UK politicians risking a catastrophic new Brexit accident

Parliamentary indecision could inadvertently force the UK from the EU with no deal

Anti-Brexit protesters outside Downing Street. Photograph: Henry Nicholls/Reuters
Anti-Brexit protesters outside Downing Street. Photograph: Henry Nicholls/Reuters

Allstate Northern Ireland managing director John Healy's remarks on Brexit eerily echo a warning in early 2016 from then president of the Confederation of British Industry, Paul Drechsler.

Just under three years ago, as former British prime minister David Cameron and EU president Donald Tusk sat down to negotiate a deal designed to prevent Brexit, Drechsler said he feared a "braccident" – where the UK inadvertently voted to leave Europe while wanting to stay – more than anything else.

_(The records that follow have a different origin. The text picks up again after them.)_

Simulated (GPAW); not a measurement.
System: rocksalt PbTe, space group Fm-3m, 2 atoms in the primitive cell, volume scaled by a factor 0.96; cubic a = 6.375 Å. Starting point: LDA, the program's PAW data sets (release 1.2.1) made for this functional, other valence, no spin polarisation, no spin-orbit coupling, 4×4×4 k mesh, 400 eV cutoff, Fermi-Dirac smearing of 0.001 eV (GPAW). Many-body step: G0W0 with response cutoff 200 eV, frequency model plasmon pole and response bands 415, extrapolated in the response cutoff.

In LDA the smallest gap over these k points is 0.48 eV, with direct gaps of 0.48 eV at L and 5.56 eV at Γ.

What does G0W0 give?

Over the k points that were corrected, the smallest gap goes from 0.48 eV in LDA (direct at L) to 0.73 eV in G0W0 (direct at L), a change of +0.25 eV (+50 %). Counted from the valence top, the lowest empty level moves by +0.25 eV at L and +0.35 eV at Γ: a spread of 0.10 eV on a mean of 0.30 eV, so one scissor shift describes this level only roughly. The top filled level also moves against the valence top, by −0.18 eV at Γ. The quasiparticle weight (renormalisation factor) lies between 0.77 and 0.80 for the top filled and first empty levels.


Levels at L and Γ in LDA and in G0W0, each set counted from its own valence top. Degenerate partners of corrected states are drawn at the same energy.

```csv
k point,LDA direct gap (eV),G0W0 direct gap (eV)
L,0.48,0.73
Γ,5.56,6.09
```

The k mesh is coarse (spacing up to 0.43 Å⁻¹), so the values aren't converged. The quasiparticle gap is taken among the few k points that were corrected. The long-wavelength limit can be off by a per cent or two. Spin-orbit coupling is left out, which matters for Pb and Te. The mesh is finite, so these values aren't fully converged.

Healy, president of the Northern Ireland Chamber of Commerce, warned this week that uncertainty in the British parliament could result in a no-deal Brexit by default, something nobody – except possibly a handful of zealots in Westminster – actually wants.

Drechsler was speaking in Dublin in February 2016, when politicians on both sides of the Irish Sea did not believe that UK voters would opt to leave the EU. However, the CBI president did not only say that any referendum would be tight, he also remarked that the Border would cause unforeseen problems for Ireland north and south.

READ MORE

His “braccident” very much happened. People voted to leave, without knowing what it was they were leaving, creating a mess that had consequences for this country, particularly the North.

The really frightening thing is that British politicians now risk a “no-deal braccident” where, as Healy highlighted, parliamentary indecision could inadvertently force the UK from the EU with no deal, with serious consequences for businesses and workers on both sides of the Border.

Healy says businesses, including the 1,200 his organisation represents, remain in the dark about the trading conditions they will face. “It is now time to put political games to bed,” he says.

He is right. Nevertheless, Westminster politicians have thus far shown they are loath to stop playing games. This month's vote on the deal struck with Brussels by UK prime minister Theresa May will tell us if that has changed, or if they would rather stumble into braccident number two.